Every day when the clock hits 10am, workers at the SA Social Security Agency (Sassa) in Emalahleni, Mpumalanga, tell waiting beneficiaries to leave and lock the offices.
The broken-down and dilapidated building does not comply with the Occupational Health and Safety Act, so the employees have only been able to work between 7am and 10am since February.
Grant beneficiaries who arrive after the cut-off time are sent home and told to return the following day.
When Sowetan visited the offices, which processes about 50 beneficiaries a day, some grant recipients, including those who had arrived as early as 6am, were being turned away.
The building has no emergency exits or ventilation, as none of the windows open. The bathrooms do not have extractor fans to expel smelly and moisture-laden air from the toilets.
Paint is peeling off the damp walls and mould has formed on the rotten ceiling.
Sassa spokesperson Andile Tshona said the office had to reduce its opening hours because the building does not fully comply with the Occupational Health and Safety Act.

“Section 8 of the Act states that every employer shall provide and maintain, as far as is reasonably practicable, a working environment that is safe and without risk to the health of their employees,” he said, adding that the department of employment and labour found that the building did not tick all the boxes outlined in the act.”
One of the beneficiaries who was sent home when Sowetan visited the offices was 28-year-old Thando Mabena, who had been there three times for a review of her eight-year-old son’s disability grant without being helped.
“I cannot get here as early as 6am because it’s still dark and I’m using a taxi,” said Mabena. “Today I was just going to collect forms, but they still told me to come back tomorrow, just for forms. Where will I get the money to come here so that my son gets his grant next week?”

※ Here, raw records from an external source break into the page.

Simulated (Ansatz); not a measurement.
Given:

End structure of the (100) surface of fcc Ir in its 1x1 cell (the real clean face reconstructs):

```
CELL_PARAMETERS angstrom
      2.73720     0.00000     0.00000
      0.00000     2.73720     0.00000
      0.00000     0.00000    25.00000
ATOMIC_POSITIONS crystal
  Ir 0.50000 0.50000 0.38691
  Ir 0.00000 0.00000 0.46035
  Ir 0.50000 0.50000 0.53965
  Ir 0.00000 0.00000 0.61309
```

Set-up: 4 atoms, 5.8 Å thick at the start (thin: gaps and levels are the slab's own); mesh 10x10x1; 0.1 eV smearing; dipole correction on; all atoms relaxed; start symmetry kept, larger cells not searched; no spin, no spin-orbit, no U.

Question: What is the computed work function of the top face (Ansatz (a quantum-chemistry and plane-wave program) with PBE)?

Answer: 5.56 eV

Agnes Ngubane, 53, said she stopped receiving her disability grant last year and has not been able to get it renewed. She said she has had to borrow money from neighbours to travel to the Sassa office, but has been sent home numerous times.
“I was here last Friday and they sent me back because they have closed,” she said. “And then I got the opportunity today to just get inside, but they told me that I need to come back to do my review in September.”
Tshona said the public works department was “working on getting Sassa an alternative building”.